Correction: After publication of this piece, both Black and Orange and the Hamilton announced they were cutting back their late-night hours. This version has been updated to reflect that.
In her ninth foot-numbing hour of adding the finishing touches to handcrafted hamburgers, Iliana Navarro’s eyes strayed from the chopping block to the clock on her cellphone.
It was 1:37 a.m.
“Don’t watch the clock!” Raynold Mendizabal, chef and co-owner of Black and Orange, yelled in Spanish. “It will make you crazy. Focus on the work.”

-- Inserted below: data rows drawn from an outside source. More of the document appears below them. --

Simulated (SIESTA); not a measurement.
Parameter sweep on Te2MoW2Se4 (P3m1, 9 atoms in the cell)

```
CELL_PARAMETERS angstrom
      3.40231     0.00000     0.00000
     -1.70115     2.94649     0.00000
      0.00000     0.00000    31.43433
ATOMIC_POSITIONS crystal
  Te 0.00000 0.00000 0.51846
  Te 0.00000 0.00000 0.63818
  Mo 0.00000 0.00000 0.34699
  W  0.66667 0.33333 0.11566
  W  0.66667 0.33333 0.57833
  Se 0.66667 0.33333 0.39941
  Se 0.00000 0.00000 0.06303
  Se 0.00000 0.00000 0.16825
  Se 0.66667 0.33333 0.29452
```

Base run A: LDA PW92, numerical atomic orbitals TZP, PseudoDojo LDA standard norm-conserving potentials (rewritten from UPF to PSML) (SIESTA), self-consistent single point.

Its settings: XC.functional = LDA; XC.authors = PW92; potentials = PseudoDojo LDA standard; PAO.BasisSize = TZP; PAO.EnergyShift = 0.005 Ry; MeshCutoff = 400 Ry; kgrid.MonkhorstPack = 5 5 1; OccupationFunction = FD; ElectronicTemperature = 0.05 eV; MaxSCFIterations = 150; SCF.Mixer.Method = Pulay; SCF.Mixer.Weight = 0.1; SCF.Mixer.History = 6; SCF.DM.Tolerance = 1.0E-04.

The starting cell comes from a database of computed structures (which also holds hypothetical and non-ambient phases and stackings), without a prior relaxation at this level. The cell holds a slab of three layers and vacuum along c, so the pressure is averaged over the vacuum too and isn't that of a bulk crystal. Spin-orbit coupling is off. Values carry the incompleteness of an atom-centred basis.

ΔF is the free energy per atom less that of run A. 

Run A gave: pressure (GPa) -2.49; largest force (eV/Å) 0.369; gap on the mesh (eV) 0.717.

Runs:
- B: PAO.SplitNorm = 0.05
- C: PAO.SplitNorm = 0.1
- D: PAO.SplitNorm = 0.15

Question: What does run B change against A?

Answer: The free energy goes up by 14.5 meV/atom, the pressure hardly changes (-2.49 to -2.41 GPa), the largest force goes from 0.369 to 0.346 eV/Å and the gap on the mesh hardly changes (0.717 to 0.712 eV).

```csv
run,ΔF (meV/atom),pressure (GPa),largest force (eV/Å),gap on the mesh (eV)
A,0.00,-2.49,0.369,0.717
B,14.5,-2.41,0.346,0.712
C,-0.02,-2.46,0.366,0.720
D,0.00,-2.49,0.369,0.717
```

When the grilling started in February at this upscale hamburger joint just south of U Street on 14th Street NW, Mendizabal vowed to keep the doors open until 5 a.m. every day. It isn’t unusual for a pizza joint to keep such hours on weekends. But on Wednesdays? Even the historic Ben’s Chili Bowl locks up at 2 a.m.
On its 17th night of existence, Black and Orange’s gamble wasn’t looking good. The place hadn’t had a customer in nearly an hour.

Mendizabal, who fled Cuba in 1994 on a raft made of tires, wasn’t deterred. A physicist in his homeland, he had a Darwinian perspective on the challenge ahead.
“There is always going to be something to fear,” he said, invoking a story his grandfather told him. “The zebra doesn’t need to fear the lion; he just needs to run faster than the other zebras. Ha-ha, right?”
Black and Orange was testing a question that demographers and late-night revelers have long debated: Is the District slowly evolving into a 24-hour city?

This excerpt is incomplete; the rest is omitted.